Something Old, Something New
From the construction end, Dickson began with what was almost a clean slate.
“Outside of demo required to put in the plumbing, mechanicals, HVAC, etc., we didn’t have to do much to the existing structure,” Dickson says. “It was a vacant concrete shell — concrete floors, walls, even ceilings — and we were able to refurbish and use the existing windows and add just a few new ones. Our goal was to use as much of the existing structure as possible. It was more about finding the right layout and creatively defining spaces than about tearing down and building up walls.”
The team’s goal of using as much as possible of the existing structure created an interesting design challenge: how to honor the building’s midcentury bones while playing up the original Cedar Tavern bar’s Victorian sensibilities.
Spencer embraced the challenge. “I liked the idea of mixing the modern and the old. That’s what shaped the overall design vision,” she says. “Everything started with the old bar. We wanted to respect the time period that it’s from but present it in a fresh way that would give it a new life here in Austin. But it also had to make sense in this Post-War building, so I ended up crossing a lot of borders between Victorian, art nouveau and midcentury modern. The idea was to stay true to older materials and aesthetics but to throw in some modern twists. The more I started looking at midcentury stuff, the more threads I found to art nouveau and late 1800s design inspirations, so it felt natural.”

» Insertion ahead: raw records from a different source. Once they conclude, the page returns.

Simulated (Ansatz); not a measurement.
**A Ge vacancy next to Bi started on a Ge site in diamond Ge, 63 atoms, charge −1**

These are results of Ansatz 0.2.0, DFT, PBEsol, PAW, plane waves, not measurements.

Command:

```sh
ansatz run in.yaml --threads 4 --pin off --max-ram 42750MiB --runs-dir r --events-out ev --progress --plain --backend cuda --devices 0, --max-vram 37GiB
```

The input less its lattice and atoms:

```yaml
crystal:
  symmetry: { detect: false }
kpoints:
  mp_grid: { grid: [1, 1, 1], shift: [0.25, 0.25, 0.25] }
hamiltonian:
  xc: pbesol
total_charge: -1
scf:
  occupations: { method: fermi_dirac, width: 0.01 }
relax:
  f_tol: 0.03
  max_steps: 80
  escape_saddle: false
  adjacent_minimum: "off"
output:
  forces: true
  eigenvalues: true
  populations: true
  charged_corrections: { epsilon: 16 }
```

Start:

Examples of period mixing can be seen throughout Eberly, from flooring to wall coverings to furnishing and lighting. The Cedar Tavern bar itself — constructed of intricately carved mahogany, brass and stained glass — set the tone for materials and color selections, including mahogany, rich saturated blue and brass. Millwork and furniture designs in the dining room were inspired by midcentury modern furniture designer Kent Coffey’s work with a hint of art nouveau for softness. The glass-enclosed study, classically Victorian in style, takes a modern turn thanks to nouveau-style steel beam framing and concrete ceiling beams.
Custom tile flooring in the Cedar Tavern was inspired by photos of mosaics in buildings built in the 1800s. “The sunburst pattern is similar to something I saw in one of the old photos, but I gave it larger scale and a more modern look,” Spencer says. “I used that same approach for much of the lighting as well. Many of the brass fixtures were salvaged from old Navy ships, but they were rebuilt to be different and more modern from what they originally were.”
Utilizing as much as possible of the existing building also meant embracing concrete in the design palette: It’s used creatively and prominently throughout. Says Spencer, “I used to live in Barcelona and love Gaudí. He used concrete in very elegant art nouveau ways, so again, it was giving this material a sort of old/modern twist. We wanted to show it off instead of trying to hide it.”
When the team removed a section of concrete ceiling panels from an interior area to create an open-air patio, they repurposed them as pavers. “They’re very thick and were monsters to deal with. We had to bring Bobcats in to move them around and get them in place,” Spencer says. “We cut them in squares and put artificial turf between them for a modern English garden feel. We also added a concrete fountain feature on the patio, made by a local artist who specializes in concrete sculpture.”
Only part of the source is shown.